These two tombs could not be disturbed without endangering the house. There is no doubt a graveyard existed here. Quantities of bones have been found in the surrounding grounds by the late Alderman Thomas Power, J.P. A chapel too must have existed on the spot, where Messrs. Power & Son's machine works are situated. this there is considerable testimony.

Of

To begin with, the existence of a chapel most probably gave rise to the passage up to it, called " Chapel-lane," which many centuries later became the passage to what we now call old St. Mary's, which stood at the town rampart between Chapel-lane and James's-street. If a chapel existed on the spot, was it merely a private chapel of the mansion which stood here; or did it take its date from far earlier origin? The latter supposition seems established by all the facts at our disposal. One of the several city mansions built in the sixteenth century in Kilkenny occupied the site of the publichouse, and of Messrs. Power & Son's warehouse. But it was separated from the old building at rere by what was known as Coffee-house-lane, down to a late period, the ecclesiastical remains being still visible in the machine works. In Chapel-lane, upon the gable of this building, there yet appears, through the many changes which the masonry has undergone, the pointed jamb of a window, and inside are two small alcove openings pointed, not splayed, which are plainly ecclesiastical. But there are other strange remains in the same wall which we believe have never yet been noticed by any archeologist, and this even in Kilkenny, where everything has been so well described. There are two pairs of doors and windows in a continuation of the same wall in which the two alcove windows are. The whole length of this building in which these remains are is 80 feet, and breadth 40 feet. As before stated, it was separated from the mansion in front by a laneway which ran out into High-street at right angles to Chapel-lane, where it communicated with this old building, and then passed between the warehouses now occupied by Messrs. Power & Son and Messrs. E. Smithwick & Co. The two pairs of windows and doors, quite close to each other, are in the back or west wall of the machine works. These structures are plainly belong

ing to the twelfth, or beginning of the thirteenth, century; and it becomes an interesting question to divine what brought them here. One of the doors shows a rude attempt to construct an arch from two stones, and the window, in the accompanying illustration, which is 3 feet from it, shows a flat lintel of a single stone on top.

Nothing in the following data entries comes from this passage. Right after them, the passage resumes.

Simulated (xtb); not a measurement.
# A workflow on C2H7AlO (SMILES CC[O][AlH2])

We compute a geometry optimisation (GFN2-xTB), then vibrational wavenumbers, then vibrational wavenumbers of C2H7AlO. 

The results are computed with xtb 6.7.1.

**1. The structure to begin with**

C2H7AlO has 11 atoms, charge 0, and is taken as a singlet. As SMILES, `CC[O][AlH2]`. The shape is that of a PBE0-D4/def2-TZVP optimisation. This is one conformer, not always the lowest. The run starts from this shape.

Window in Wall, in Chapel-lane,
Kilkenny.

The other door and window may be of later construction. They are like what we see in thirteenth-century churches. The door has a round-arched top; the window a single stone flat lintel. The two pair of opes are in the same wall with the alcove windows, which runs a distance of 80 feet from end to end.

In 1865 Mr. L. J. Power gave to Mr. J. G. Robertson a carved stone, which Mr. Robertson says in the Transactions was "the apex of a gable barge with the base of a cross at top." We have thus on the spot the doors and windows of an ecclesiastical structure; we have the evidence of large quantities of bones in the soil; and we have also the head-stones; so that a conclusion that a chapel and graveyard existed here, is irresistible.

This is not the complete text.